RE: Hello, New atheist having a meltdown
September 22, 2018 at 7:17 pm
(This post was last modified: September 22, 2018 at 7:18 pm by Dragonfly.)
(September 22, 2018 at 5:03 pm)Aliza Wrote:(September 22, 2018 at 4:39 am)Dragonfly Wrote: Hello,
I was raised in an evangelical Christian fundamentalist home. Fourteen years ago I couldn't take it anymore but couldn't stand the feeling of being "nothing," and Judaism seemed to be a much kinder, truer religion, so I astonished my family by converting to Judaism. I fell away from Judaism over the years, got very religious again a couple of months ago, but just couldn't get anything out of it. Since Rosh Hashanah a couple of weeks ago, I really started searching. I talked with a rabbi, visited a church again and felt totally disillusioned. I've spent countless hours in the last week studying atheism, creationism, religion, philosophy, science, cosmology, evolution, myth, etc., and one by one my beliefs broke. Evolution happened, the world wasn't created in six days, the Big Bang happened, there is no God. I've been hanging onto a delusion out of fear.
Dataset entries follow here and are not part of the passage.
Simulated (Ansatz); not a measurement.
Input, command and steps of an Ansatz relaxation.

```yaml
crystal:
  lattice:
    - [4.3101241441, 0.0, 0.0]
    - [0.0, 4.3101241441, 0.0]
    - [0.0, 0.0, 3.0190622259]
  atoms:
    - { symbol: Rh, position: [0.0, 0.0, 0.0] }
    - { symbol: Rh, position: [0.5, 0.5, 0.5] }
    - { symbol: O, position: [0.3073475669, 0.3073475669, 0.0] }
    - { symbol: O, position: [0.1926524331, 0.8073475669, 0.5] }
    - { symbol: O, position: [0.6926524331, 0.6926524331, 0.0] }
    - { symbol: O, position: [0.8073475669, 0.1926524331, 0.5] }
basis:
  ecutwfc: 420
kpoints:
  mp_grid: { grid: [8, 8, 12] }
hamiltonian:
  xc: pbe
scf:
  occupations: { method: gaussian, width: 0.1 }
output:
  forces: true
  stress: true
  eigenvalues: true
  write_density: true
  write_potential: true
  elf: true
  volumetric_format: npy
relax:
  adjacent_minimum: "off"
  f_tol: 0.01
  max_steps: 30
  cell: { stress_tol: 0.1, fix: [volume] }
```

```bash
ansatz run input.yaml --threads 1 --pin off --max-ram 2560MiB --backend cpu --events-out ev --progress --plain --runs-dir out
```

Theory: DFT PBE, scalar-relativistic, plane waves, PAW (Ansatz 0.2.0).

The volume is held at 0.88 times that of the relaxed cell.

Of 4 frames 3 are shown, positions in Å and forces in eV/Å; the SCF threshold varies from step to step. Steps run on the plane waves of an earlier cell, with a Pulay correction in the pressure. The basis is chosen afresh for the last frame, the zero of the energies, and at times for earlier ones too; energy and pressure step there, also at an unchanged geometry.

I just came to this realization tonight, and I feel absolutely devastated and lost. I'm a 50-year-old woman who's spent her life making choices based on religion. There is no God to comfort me, guide me, protect me, or intervene in my life. There is no Heaven. I will never see my family, friends, or pets again once they/I die. My entire schema for living has fallen apart. I feel devastated and terrified.
If you have any guidance, please help me.
thanks,
dragonfly
Hey Dragonfly,
I'm also Jewish, and as I was reading your post, I wondered what denomination you converted into. Some Jewish denominations are more like cultural clubs than religions, and even more religious denominations are less about beliefs and more about actions. I'm sorry that you got hurt like this.
I converted Conservative but was leaning to Orthodox with some of my beliefs. I still believed in a literal 6-day creation. I guess a lot of my beliefs from fundamentalist Christianity were carried over, too. I now live across the country from my sponsoring rabbi. He knows I've been having problems of some kind, and I promised I would call him after the high holidays. Now I am dreading it. I don't want to disappoint him or want him to try to persuade me to hang onto Judaism. I feel like I should keep my word. I'm trying to feel out how to approach promises now that I don't believe in God, for one thing. Maybe I'll just give it a while before calling him. I'm in a pretty fragile state right now.
Thanks for your support.
(September 22, 2018 at 6:20 pm)Fireball Wrote: Hi, Dragonfly! Consider your earlier life and development to be like the nymphal stages, where you finally emerged at the last molting as an adult dragonfly. I too felt quite a bit of angst when I realized I was an atheist, given the sort of opprobrium that they were given by the religious.I like that illustration! Opprobrium, indeed (and I had to look that one up--great word!).